SEC falls foul of proxy astroturf
Did the SEC cite fake letters to support its proxy clampdown?
The SEC’s attempts to impose tough new regulations on proxy advisers have taken a sinister turn following revelations its chairman has been citing fake investor letters in ‘support’ of its proposed changes.
The Security and Exchange Commission’s (SEC) chairman, Jay Clayton, has been left red faced after he cited around seven of these dubious letters at a recent Commission meeting in Washington.
According to Clayton, the letters were written by ordinary investors who were thoroughly enthused by the SEC’s proposals to overhaul its proxy adviser rules. The move would seriously limit the ability of shareholders to effectively exercise their stewardship responsibilities.
These ordinary ‘Joanne Bloggs’ investors apparently included an army and marine veteran, a retired teacher, a police officer, a single mother, and a retired couple.
What is Astroturfing? Astroturfing is a PR/propaganda technique used to favorably manipulate public opinion through artificial “grass-roots” support for a specific corporate or political agenda. Astroturf campaigns are funded by special interest groups and typically marked by fake blogs or websites containing “research” by “experts” to discredit legitimate analysis or experts whose views are deemed to be threatening.
As one letter, purportedly written by the retired teacher, Pauline Yees, implores: “I have learned the SEC is considering the regulation of companies that specialize in providing administrative support to corporations and pension funds when getting shareholder approval for investment decisions. I urge the SEC to do so”.
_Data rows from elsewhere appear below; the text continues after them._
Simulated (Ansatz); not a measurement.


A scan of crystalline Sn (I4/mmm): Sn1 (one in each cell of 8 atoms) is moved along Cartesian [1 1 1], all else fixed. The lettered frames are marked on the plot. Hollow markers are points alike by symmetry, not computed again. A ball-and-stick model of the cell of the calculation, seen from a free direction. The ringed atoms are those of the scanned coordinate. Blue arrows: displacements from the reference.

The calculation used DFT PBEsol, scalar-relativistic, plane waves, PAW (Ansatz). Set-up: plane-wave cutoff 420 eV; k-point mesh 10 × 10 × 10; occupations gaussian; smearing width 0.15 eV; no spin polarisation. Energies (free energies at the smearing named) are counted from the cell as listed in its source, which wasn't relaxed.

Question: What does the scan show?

“People who served the public in their working years as teachers, first responders, and other important functions should be confident that public pension funds adhere to the judiciary duty to be managed mainly with maximum growth security in mind. We are depending on that money for our later years.”
Then an impassioned letter from army veteran Ray White writes: “I believe it is an absolute disgrace third parties are making decisions with my money to promote their own personal agenda. When I first started investing, I believed that making investments in mutual funds meant that my fund advisor was to do his or her best to make the right choices for my financial interest”.
“I am sorry to say I no longer believe that, and it truly saddens me. I urge you to please do the right thing and uphold the rights of shareholders everywhere.”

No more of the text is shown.